How to become a professioal developer (1)

Posted on Nov 2, 2009

In this post I will talk about how to become a professional developer, whether you are a freelance developer or a team member inside of a company we are all unprofessional until proven other wise.

I was very impressed and took great notes from Uncle Bob before writing this post, but this post also comes from the heart after seeing more than a couple of teams struggling, freelancers loosing clients and more…

This post will be written point after point, I will explain each of these points in my language and give you examples from real life, where I saw things went wrong and how you can improve them in your own micro-cosmus.

OK, let’s see, you are a developer. Freelance or you are working inside a team in a big company, this doesn’t really matter, all you should do is follow these steps and I guarantee you will become better at whatever it is that you do.

Let’s start shall we?

Discipline

Uncle bob really talks about this a lot, I really agree with him and I think this is where it all starts, you should adopt a series of disciplines. Something like I write a test every day to get better at TDD (Roy Oshrove calls this TDD Kata).

I personally have my own discipline wall in my home office, this wall contains post-it notes with stuff like “I will always deliver on time”, “Answer every question like it’s the first time you answer it” and more.

I’m not saying any of these will fit you but I think you know what will fit you, whether it’s a TDD Kata or notes to yourself or anything that pops into your mind.

Short Iterations

I always work in short iterations with my clients, I never take a 3 month project and deliver it after 3 month time it is due. A project schedule looks like this. SC –> Sign contract

SC + 4 –> Detailed design document

SC + 6 –> Approval of design document

SC + 12 –> Admin system wireframe

SC + 15 –> Website wireframe

It goes on like this until 3 months are due and the project is done and ready, the client is happy why???

Well, the client is happy because he could and did give out comments about the progress at any point, he has the feeling (true) that this website is his and not done by an outsider, this website I created has the client’s say in it and it shows.

This of course is not only true for websites, I do this the same with Flex applications and API’s I create.

Note: This does not mean you overwhelm your client with details about what query method to use, using Nhibernate or Subsonic, keep the minor technical details to yourself

Don’t get stuck

Sometime I see whole teams in a company sitting and telling me at a consulting meeting “QA did not complete the report” so we don’t know what is wrong with the system and we can’t continue.

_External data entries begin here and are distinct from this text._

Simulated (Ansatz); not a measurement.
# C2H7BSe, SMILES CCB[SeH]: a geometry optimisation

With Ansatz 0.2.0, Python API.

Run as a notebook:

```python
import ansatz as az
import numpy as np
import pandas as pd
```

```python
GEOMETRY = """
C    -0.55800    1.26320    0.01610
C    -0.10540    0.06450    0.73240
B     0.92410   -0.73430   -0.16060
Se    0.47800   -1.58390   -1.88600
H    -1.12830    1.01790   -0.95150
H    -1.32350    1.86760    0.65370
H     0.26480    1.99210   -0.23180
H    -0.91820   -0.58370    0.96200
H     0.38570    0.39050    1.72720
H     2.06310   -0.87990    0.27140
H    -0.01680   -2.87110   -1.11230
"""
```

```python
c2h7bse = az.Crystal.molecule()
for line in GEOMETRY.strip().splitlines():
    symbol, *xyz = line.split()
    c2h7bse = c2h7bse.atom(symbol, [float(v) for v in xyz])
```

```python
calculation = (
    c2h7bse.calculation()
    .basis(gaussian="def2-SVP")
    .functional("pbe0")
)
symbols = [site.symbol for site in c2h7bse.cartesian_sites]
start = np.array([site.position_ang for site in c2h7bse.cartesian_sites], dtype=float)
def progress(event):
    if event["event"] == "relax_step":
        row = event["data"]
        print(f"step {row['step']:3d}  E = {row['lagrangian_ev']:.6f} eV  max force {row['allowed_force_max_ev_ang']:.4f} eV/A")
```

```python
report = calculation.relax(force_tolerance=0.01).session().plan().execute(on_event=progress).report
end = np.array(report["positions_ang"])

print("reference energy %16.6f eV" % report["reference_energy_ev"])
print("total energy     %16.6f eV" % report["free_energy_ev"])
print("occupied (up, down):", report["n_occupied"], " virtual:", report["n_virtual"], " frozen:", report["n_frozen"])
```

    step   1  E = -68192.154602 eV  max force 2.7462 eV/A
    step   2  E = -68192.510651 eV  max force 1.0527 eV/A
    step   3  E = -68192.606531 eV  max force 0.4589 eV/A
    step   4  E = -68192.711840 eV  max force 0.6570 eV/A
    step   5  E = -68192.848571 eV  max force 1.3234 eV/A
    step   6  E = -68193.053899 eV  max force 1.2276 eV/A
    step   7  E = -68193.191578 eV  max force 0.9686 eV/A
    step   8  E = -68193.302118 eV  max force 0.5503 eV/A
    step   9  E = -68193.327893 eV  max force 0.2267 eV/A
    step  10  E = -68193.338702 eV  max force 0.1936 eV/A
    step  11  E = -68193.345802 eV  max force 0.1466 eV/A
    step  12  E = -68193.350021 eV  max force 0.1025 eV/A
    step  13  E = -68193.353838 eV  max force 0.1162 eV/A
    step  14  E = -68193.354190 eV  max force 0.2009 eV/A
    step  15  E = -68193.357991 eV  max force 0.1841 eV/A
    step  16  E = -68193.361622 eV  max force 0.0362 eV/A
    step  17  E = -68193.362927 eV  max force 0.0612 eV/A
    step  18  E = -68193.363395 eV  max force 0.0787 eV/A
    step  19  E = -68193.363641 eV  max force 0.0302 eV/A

In other cases I see developers sit for hours waiting for another team of developers to finish a module they have to use to continue work.

The only problem is that same developer / team of developers have hundreds of other things to do, from bugs in their bug tracking system to tests they still did not implement and more.

Do not sit around doing nothing, whatever you do it will be better than doing nothing, even if you write an MVC application to learn MVC it’s better than nothing.

I swear to you I have seen developers email something like this:

I cannot continue the work I’m supposed to do because XXX did not supply the API for the YYY module, I will continue work tomorrow, hopefully I will have the module ready by then.

Well, do you think after this module is ready this developer can notify “finished” on this project, I don’t think so, in-fact, I consulted to that company for a couple of month’s so I know that for a fact.

Avoid Coupling

Seperate yourself and your teams from other developers and other teams, do not allow for your work to be dependent on any one or anything else other then you and your team, if a software design from management includes module coupling between you and another team something is wrong, no good can come out of this, tests will not be written and work will never be done on time.

I’ve seen a developer from a company that got help from an outsourced developer, he sent the developer the source code and then declared he cannot continue because the other developer must finish, that is not true, if this company would have used version control then they could have let the outsourced developer write a patch and then commit it into their application.

This is also true when talking about programming but I will not get into that in this post.